It should come as no surprise that vehicles driven largely by a computer, will not only require a lot of data to safely navigate the streets, but these systems will also generate a lot of data over the course of their trip, as well. Not only will this complicate who owns the data and how to protect the data, but it also implicates how this data should be used. To some stakeholders this information will be vital to further optimize driving systems and city-landscapes as our urban centers become more and more congested. To others, implications of privacy and a burden on internet infrastructures means sharing of data should be limited to the greatest extent possible. But, this also means that infrastructures, business models, and concepts of how data is managed and moved will evolve with the autonomous vehicle as well, in an effort to work with these stakeholders and consumers. The transition to these data-heavy driving systems will be gradual, dependent on not only technological advancements, but based on buy-in by regulators and consumers alike. Regardless of the potential use of this data, what is known is that the infrastructure as we have it now, will not be the system we see in five years, let alone 25 years.
The shift from human drivers, to semi-autonomous and fully autonomous systems will mean magnitudes more data to be stored, data to be analyzed, and for some, data to be shared. And this data won’t come simply from the cars themselves, cities are looking to expand smart systems, it means data coming from street lights and traffic lights, bridges and tolls, and the roads themselves. This data being generated won’t be small. In some cases, some of the autonomous vehicles might generate up to four terabytes of data per date (for comparison, the average photo taken by your smartphone is less than 10 megabytes and one terabyte equals approximately 1 million megabytes). Not all this data will be stored on the vehicle. Some might be analyzed in real time, on the vehicle as it looks to navigate the roadways. In other instances, it might be uploaded to a server in another city, state, or country, for further analysis. In other instances, it might be sent to other vehicles or to the infrastructure to assist fellow drivers in real time.
This endless necessity to connect to a system means cities and roadways will need to harden their infrastructure for low-latency wireless communication and data storage systems to comprehend the unfathomable amount of data generated each minute of each day. The Automotive Edge Computing Consortium, or AECC estimates that by 2025, the amount of data generated each month by autonomous vehicles could exceed 10 exabytes per month (this is just under 1,010,000,000,000 megabytes, or about 1,000 times the amount of data generated today).

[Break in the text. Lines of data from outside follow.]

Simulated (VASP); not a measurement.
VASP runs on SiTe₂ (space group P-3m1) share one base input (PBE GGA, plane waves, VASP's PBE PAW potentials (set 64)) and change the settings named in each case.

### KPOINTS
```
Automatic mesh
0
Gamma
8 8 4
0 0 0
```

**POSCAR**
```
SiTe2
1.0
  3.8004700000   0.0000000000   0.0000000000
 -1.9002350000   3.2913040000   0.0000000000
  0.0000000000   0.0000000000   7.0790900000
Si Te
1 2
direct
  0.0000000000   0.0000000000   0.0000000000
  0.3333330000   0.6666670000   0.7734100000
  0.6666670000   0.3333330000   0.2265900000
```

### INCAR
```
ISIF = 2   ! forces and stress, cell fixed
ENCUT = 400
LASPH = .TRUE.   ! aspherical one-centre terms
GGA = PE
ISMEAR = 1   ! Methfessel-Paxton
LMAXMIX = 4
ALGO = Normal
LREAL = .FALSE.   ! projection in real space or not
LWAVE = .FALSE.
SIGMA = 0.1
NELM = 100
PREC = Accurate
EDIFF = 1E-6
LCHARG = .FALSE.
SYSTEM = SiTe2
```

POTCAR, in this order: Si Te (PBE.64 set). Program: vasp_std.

To some, the roll out of the next generation of cellular towers, known as 5G, will be the forefront of this data-driven automotive industry. This next generation of wireless system will have higher speeds and lower latency than the current industry standard of 4G. Even that system may not be enough to manage the monolithic amount of data uploaded on a daily basis. Even further complicating matters, some systems might require real-time communication with their cloud-based systems to ensure correct positioning and understanding of the environment around them. This becomes further complicated as 5G cellular connections suffer from shorter ranges than 4G systems, and easily encounter interference due to buildings and other structures. This means that urban and suburban settings could see decayed connectivity when infrastructure strain becomes too great.
In an effort to combat infrastructure strain, some system architects are looking at integrating mesh networks and mobile-micro clouds amongst the on-the-road vehicles as a supplement or replacement to their centralized systems. This mesh system will connect the vehicles on the road with each other. This communication between vehicles will enable them to share their own spatial awareness and leverage the computing power amongst each vehicle in the mesh network to process their collective surroundings. This will amplify the computer power of an individual car to that of the mesh network, as well as enable the system to communicate in quicker sequence, with less latency and more real-time data.
As autonomous vehicles integrate into our day-to-day commuting lives, the data they generate will not only help us move to and from our desired location, but tell us more about our daily commutes than we could likely imagine. As this data becomes generated, transmitting, analyzing, and storing this data will remain an ever growing challenge, beyond the struggle of safely navigating our roadways.